By Chico Harlan
Washington Post Staff Writer
Saturday, August 22, 2009
All summer, Stephen Strasburg -- separated from the Washington Nationals by three time zones and one prominent sports agent -- tried his best to distance himself from getting too much information about his potential future team. It was better, he figured, to narrow his world into what mattered: workouts, friends, a little travel.
But on Friday, Strasburg signed a professional contract. His name materialized on Washington's 40-man roster. By nightfall, Strasburg, wearing a navy Curly W polo shirt, settled into a Nationals Park suite and got a first impression. In some respects, he saw a typical 2009 performance. For one thing, it rained, delaying the game by 20 minutes in the eighth. For another, Washington lost, the bullpen providing a late-inning lowlight. And this year's Nationals have struggled to contend with both the clouds and themselves.
Still, Friday's game -- a 7-3 decision against the Milwaukee Brewers, with 26,307 in attendance -- fizzled into a fourth consecutive defeat because of the latest weak performance from a usually muscular offense. For the Nationals, the lowly run productivity is a deviation -- the team has the third-best batting average in the National League -- but it's also saddled the games of the last week. This homestand, Washington has now scored 3, 4, 1 and 3 runs. This, from an offense that averaged 6.0 runs per game from July 25 until Aug. 16.

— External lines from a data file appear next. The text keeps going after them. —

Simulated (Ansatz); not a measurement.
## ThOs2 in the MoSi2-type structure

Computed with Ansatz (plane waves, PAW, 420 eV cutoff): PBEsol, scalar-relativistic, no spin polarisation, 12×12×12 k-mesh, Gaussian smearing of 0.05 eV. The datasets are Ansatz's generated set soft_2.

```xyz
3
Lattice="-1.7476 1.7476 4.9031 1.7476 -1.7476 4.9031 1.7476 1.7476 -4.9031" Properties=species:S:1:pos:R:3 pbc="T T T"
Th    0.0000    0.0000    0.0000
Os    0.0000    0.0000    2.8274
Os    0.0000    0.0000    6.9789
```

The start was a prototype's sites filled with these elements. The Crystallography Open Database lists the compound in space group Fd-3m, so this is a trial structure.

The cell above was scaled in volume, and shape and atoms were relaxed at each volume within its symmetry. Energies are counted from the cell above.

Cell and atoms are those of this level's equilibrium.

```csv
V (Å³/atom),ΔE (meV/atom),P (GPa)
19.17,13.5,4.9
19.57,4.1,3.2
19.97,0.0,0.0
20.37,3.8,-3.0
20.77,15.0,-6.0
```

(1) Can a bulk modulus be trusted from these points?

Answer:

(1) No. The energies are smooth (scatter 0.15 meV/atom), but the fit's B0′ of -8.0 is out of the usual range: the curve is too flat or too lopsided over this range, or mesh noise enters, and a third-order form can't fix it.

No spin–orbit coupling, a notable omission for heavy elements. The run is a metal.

So what happened? Formidable opposing pitching explains part of it. Colorado, the first opponent this week, used Ubaldo Jiménez, Jason Marquis and Jason Hammel -- a trio interim manager Jim Riggleman described as perhaps the toughest of the season. Milwaukee, though, relied on Braden Looper, a middling starter with a 5.03 ERA. Looper held the Nationals to four hits -- including an Adam Dunn first-inning homer -- through six, and then the bullpen finished it off. Todd Coffey threw just eight pitches in a perfect seventh. He threw eight more in a perfect eighth.
"Hitting goes in cycles," Dunn said. "Our pitchers are keeping us in the games. We just haven't been able to score runs like we have or we need to."
Before Trevor Hoffman could come on in the ninth for his 581st save, and his first at Nationals Park, Washington reliever Jorge Sosa hijacked the save opportunity, turning a two-run game into a five-run game in the top of the ninth. Sosa, to start the inning, allowed three consecutive singles, then a walk, then another single, as Milwaukee padded its lead.
Hoffman surfaced in the ninth and immediately gave up Ryan Zimmerman's 25th home run of the year, but he retired the final three in order.
"For the most part in that game we were down a couple runs and Milwaukee had three runs, four runs," Riggleman said. "The message I said to our ballclub: When the other club has got four runs, we [should] win those games, and that has not been the case the last few days."
Washington fell behind in the earlier innings on account of two home runs given up by starter J.D. Martin (6 2/3 innings, four earned runs). A paint-the-corners soft-tosser who thrived with Class AAA Syracuse before his call-up, Martin has learned in the big leagues about his scant margin for errors. When he misses the corners, balls travel.
Martin only permitted four runs against Milwaukee, but three of those came from home runs -- a Prince Fielder two-run launch just several feet beyond the center field wall in the first, and a Casey McGehee solo homer that sailed over the left field visitor's bullpen in the fourth. Martin has allowed seven home runs in 34 innings, or 1.85 per nine innings. Only one Nationals starter, Collin Balester, has a poorer rate. Three times in his last five outings, Martin has given up at least two blasts. Just for perspective, the Nationals are 6-26 this season when giving up two or more home runs.
"I feel like I made a couple mistakes and they capitalized on it," Martin said. "And otherwise I felt great."